Forum Moderators: coopster

Message Too Old, No Replies

Remove duplicate words

         

Blue_Dog

4:48 pm on Apr 21, 2007 (gmt 0)

10+ Year Member



Hi,

I have some chunks of text where I need to remove duplicate words. e.g. "one one, two three, two" should be "one, two three,)".
I could do that using arrays etc, but it's quite slow doing that way because of the size of the text. Is it possible to achieve the same result using regular expressions and preg_replace?

Many Thanks

eelixduppy

6:40 pm on Apr 21, 2007 (gmt 0)



Welcome to WebmasterWorld!

>> Is it possible to achieve the same result using regular expressions and preg_replace?
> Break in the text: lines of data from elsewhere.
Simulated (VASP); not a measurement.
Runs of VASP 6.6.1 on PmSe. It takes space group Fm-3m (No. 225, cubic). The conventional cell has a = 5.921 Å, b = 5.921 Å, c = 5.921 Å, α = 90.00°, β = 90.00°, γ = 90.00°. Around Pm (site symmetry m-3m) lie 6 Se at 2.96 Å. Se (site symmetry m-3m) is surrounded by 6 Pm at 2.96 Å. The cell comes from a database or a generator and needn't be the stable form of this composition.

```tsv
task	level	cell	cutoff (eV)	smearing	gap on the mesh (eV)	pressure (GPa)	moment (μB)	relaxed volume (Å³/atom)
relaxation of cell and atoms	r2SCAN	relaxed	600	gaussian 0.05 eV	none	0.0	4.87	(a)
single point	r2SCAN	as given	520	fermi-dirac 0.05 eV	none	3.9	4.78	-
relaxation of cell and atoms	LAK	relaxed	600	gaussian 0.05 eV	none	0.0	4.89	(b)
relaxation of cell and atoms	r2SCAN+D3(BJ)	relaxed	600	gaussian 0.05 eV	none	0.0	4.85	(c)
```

I do not think you are going to be able to do this with regular expressions.

I'd say the best way you are going to be able to do something like this is to explode [php.net]() the string into an array of words, and then use array_unique [php.net]() to get rid of the duplicates.

Good luck!

eelixduppy

1:58 pm on Apr 22, 2007 (gmt 0)



explode() might actually not be the best way to go about this because the punctuation will be included in the array, and therefore unless a comma, period, etc.. follows all the duplicate words, they won't "match". The following should work, however. :)

$string = "one one, two three, two";
$string = preg_replace("/([,.?!])/"," \\1",$string);
$parts = explode(" ",$string);
$unique = array_unique($parts);
$unique = implode(" ",$unique);
$unique = preg_replace("/\s([,.?!])/","\\1",$unique);
echo $unique;

It's not the best solution, but it works as long as there isn't the same punctuation in the string, as well.

Blue_Dog

9:11 pm on Apr 23, 2007 (gmt 0)

10+ Year Member



thanks, eelixduppy. your code works like a charm. it's a pity i've spent couple of hours writing the code using arrays...

eelixduppy

7:02 am on Apr 24, 2007 (gmt 0)



>>it's a pity i've spent couple of hours writing the code using arrays...

If your solution works flawlessly then I'd go with it. My code above may work for most instances, but it won't work for sentences with multiple periods, commas, etc... Whatever suits your needs best. :)